A lot of people want Andrew McCutchen to run more, including McCutchen, but how much would that matter?
In our minds, we might see him scoring from second after every stolen bag, but baseball doesn’t work that way.
McCutchen scored 107 runs last year, one behind league leader Ryan Braun. McCutchen managed this despite a sub-par success rate in stolen bases. The league average was 73 percent, but the Pirates center fielder, with 20 stolen bases in 32 attempts, checked in at 63 percent.
His career rate coming into last season was 76 percent, so he could easily bounce back. Had he stolen at that rate last year, can you imagine how many more steals he would have had over the course of the six-month season?
Yeah. This isn’t a particularly high-impact change we’re talking about. Sure, had McCutchen been more successful, he might have made more attempts. Maybe he’d have 33 stolen bases, matching his career high in 2010. Maybe that would have led to a few more runs. But it’s hard to find conclusive evidence that prolific base stealing is crucial to run production.
McCutchen hit the ground running in his major league debut on June 4, 2009. He had a couple of singles, a walk, a stolen base, and he scored three runs. In his career, he’s stolen 98 bases and scored 362 runs.
In that same time frame, 13 men have stolen more bases. Michael Bourn has twice as many steals, with 198. But get this: None of those speedsters has scored more runs than McCutchen.
Only six men have scored more than McCutchen since his debut. They are perennial All-Stars Ryan Braun, Miguel Cabrera, Albert Pujols, Robinson Cano, Curtis Granderson and Derek Jeter, all of whom played in stronger lineups.

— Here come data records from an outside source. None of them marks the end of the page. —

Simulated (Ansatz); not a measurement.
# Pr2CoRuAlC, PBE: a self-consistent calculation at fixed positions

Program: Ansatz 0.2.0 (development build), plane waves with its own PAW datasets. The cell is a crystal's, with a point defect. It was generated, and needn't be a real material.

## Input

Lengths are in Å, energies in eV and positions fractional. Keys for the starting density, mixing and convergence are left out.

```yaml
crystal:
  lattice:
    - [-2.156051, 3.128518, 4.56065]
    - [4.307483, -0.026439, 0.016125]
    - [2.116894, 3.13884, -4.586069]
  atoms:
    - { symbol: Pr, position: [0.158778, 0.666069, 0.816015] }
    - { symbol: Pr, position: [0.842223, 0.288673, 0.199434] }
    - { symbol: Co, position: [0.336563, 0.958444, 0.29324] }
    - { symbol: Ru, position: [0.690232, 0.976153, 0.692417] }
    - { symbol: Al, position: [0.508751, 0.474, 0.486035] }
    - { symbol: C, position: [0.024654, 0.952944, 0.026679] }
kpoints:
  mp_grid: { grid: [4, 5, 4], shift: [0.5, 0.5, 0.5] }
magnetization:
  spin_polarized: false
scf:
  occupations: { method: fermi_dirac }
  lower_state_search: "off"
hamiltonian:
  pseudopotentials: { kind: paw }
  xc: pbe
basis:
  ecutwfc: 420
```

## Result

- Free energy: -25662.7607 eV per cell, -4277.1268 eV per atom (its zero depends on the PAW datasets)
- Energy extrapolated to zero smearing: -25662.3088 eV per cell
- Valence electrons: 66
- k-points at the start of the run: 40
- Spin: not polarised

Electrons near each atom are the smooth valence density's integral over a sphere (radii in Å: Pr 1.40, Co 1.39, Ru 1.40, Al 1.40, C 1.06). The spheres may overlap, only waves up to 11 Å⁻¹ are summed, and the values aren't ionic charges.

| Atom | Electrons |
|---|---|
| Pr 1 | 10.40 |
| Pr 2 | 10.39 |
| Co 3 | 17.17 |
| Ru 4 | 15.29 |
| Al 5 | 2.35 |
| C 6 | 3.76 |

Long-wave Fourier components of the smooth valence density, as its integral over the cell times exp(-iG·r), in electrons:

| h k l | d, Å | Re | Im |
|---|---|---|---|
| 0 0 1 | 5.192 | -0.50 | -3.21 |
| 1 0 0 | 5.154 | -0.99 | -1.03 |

The runs leader, Braun, is 34 ahead of the Pirate. That’s all about Braun’s power, not his speed. He’s hit 39 more home runs, 121 to McCutchen’s 82. In stolen bases, they’re nearly even, with McCutchen having four more than Braun’s 94. (McCutchen’s played in nine more games, if you’re wondering.)
So, even in this era of diminished run scoring, stolen bases may be overrated.
Not everyone agrees. Bradley Woodrum wrote an intriguing piece for FanGraphs called “The Changing Caught-Stealing Calculus,’’ that argues that stolen bases are again as important as they were in the late 1980s. In this era of diminished power, a runner is less likely to get knocked in with a home run, so he ought to try moving up 90 feet to score on a bloop or a couple of productive outs.
Run expectancy charts tell us, based on previous history, the likelihood of a team scoring with a man on second with one out, or nobody on and two outs, and so on. Woodrum says the break-even stolen base rate in baseball — for a net gain in overall run expectancy — has dropped to around 66 percent, though that varies from team to team.
The Pirates, above average in hitting home runs last year, needed to succeed 68 percent of the time. Alas, they made it only 58 percent of the time. That was the worst percentage in baseball, even as Pirates’ opponents were successful 89 percent of the time, the highest percentage in baseball.
That kind of differential won’t do, but it would be hard to imagine it being that bad again. If new catcher Russell Martin does just an average job in cutting down would-be base stealers, he’ll look like Yadier Molina.
On the offensive side, it would seem a reachable goal to get from six successes in every 10 attempts to seven — but that’s just about breaking even. You’d prefer all that running to mean more. So maybe it isn’t as important as we think it is.
I wrote about this topic last year and was misunderstood. Teams should use whatever edges they have, and I like a successful steal (for my team) as much as the next fan. Ball games are won on small advantages, and a guy is more likely to score from second than from first. That’s a fact. But run yourself into an out and it will take at least two steals to make up for that.
So, getting back to McCutchen, here’s all I’d like to see from him this season: Score more than 100 runs again, and help the Pirates score more than 651.
Some extra steals would be fine, but let’s be more interested in the ends than the means. If McCutchen again leads the league in hits and offensive Wins Above Replacement, and finishes in the top five in batting, on-base average, slugging, OPS, singles and total bases, and the top 10 in triples, homers and extra-base hits, don’t sweat the stolen bases. He’s going to score and drive in piles of runs.